Some brief advice on data analysis
Following up from the Quantitative Proteomics and Data Analysis course, where in animated a discussion table about Inspection, visualisation and analysis of quantitative proteomics data (introductory slides and vignette), I wrote a few pieces of advice about data analysis. These are written for bio-sciences students and researchers who perform experiments and would like to analyse their data themselves, they are generally applicable to anyone who collects or plans to collect and want to analyse them.
Plan ahead
Learn about data analysis, the software or programming language you want to use/learn, how experts in your field analyse similar data, and try to practice and talk about data analysis before to actually do the work. Just as one can’t expect to start running with a marathon, don’t expect to analyse a non-trivial dataset from scratch without any prior practice.
Factor in analysis time
Data analysis takes time. Factor that in from the very beginning. I have seen too many situations were the paper/thesis had to be submitted really soon and people started to think about how to actually identify the most meaningful results from the data, or were still battling with conflicting advice from colleagues.
You won’t start your day at work with a good cup of coffee/tea, sit in front of your computer, cracked on with your data analysis and return home with all the results you expected. It will take time, multiple attempts and some amount of trial and error before you’ll consider it done.

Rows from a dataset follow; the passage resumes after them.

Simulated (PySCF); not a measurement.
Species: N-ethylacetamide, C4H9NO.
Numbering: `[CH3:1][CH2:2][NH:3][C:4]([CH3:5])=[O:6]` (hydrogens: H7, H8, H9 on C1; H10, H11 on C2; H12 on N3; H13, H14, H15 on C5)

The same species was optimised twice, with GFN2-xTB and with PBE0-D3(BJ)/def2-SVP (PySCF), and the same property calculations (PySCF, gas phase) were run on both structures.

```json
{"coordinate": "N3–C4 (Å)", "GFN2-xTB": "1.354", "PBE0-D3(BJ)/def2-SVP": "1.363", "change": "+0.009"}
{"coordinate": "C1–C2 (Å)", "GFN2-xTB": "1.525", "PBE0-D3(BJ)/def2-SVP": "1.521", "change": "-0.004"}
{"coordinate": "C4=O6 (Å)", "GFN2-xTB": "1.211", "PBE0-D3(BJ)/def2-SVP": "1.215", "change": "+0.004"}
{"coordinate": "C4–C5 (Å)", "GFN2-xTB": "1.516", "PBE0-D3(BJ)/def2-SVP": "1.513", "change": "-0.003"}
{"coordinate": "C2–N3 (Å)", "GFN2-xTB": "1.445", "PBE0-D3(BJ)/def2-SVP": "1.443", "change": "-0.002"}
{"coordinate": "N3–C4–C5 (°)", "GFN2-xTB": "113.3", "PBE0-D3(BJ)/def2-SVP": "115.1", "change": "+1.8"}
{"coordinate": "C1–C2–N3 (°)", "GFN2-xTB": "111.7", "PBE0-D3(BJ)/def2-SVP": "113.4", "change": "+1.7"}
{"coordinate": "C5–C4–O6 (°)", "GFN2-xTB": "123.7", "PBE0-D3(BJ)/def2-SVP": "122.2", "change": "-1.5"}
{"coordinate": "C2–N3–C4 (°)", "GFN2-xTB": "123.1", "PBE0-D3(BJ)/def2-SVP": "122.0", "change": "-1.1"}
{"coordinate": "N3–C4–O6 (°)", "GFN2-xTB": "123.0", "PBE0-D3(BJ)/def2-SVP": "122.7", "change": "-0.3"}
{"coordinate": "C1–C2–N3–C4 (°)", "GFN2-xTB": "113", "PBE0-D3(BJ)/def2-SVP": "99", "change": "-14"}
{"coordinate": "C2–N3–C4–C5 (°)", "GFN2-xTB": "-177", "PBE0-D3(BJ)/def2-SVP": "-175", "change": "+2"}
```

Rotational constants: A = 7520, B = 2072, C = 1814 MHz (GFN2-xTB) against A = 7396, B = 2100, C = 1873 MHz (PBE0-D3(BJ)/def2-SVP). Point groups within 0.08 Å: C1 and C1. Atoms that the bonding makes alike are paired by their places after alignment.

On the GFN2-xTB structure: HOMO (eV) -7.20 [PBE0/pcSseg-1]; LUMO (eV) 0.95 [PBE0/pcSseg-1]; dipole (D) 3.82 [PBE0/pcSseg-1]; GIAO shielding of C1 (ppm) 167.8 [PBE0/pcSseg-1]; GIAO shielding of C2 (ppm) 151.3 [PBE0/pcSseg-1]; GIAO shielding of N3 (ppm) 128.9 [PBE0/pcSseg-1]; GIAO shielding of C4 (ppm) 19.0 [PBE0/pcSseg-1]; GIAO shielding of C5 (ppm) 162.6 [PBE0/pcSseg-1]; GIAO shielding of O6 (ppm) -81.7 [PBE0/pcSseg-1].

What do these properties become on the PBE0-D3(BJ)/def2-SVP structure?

Analyse early, analyse often
Ideally, data analysis will begin as soon as the first data is produced. Don’t wait for the full dataset to be ready. At that point, chances are that you will be expected to deliver results.
Data analysis will also inform on important properties or biases in the data, which you would want to know about as early as possible. At the end, it is often too late to consider re-running some experiments or adding replicates.
Divide and conquer
Data analysis should be deconstructed in a series of mini-analyses before and after which you visualise the data and effect of whatever operation (normalisation, filtering, …) you have applied to the data. You can’t expect the analyses to be performed in one single big step, i.e. feed it into a big box (whether it is closed or wide open for you to look inside) and get an acceptable result at the end. The data and questions to be solved are generally too complex for this to work.
When decomposing the analysis in multiple steps, you’ll realise that often there are multiple ways to solve a sub-question, and it is not always obvious which one is the best. To help yourself make appropriate decision for your data, visualise it, check the downstream effects of your decision, and don’t forget what your overall goal/question is. It is surprisingly easy to get sidetracked in tiny optimisations that only have a very minor influence on the final results and end up being overwhelmed by accidental (as opposed to essential/genuine) complexity (as described here for development of large-scale software system, but also applied to large data analysis). Make sure you understand what matters most (in terms of results and analyses decisions).
Sometimes, there won’t be any obvious better way; in that case, go for the easiest, most trackeable solution, or ask for advice/help from a experienced analyst, who most likely has already stumbled on that question.
Ask for help
Better late than never, but much better early on. It is very unlikely that your data and analysis is completely new and that there’s nobody that, either has already done that kind of analysis, or has the right experience to be helpful. Ask around, or on mailing lists and forums. But make sure you first do your homework, i.e. think about the problem and try to solve it.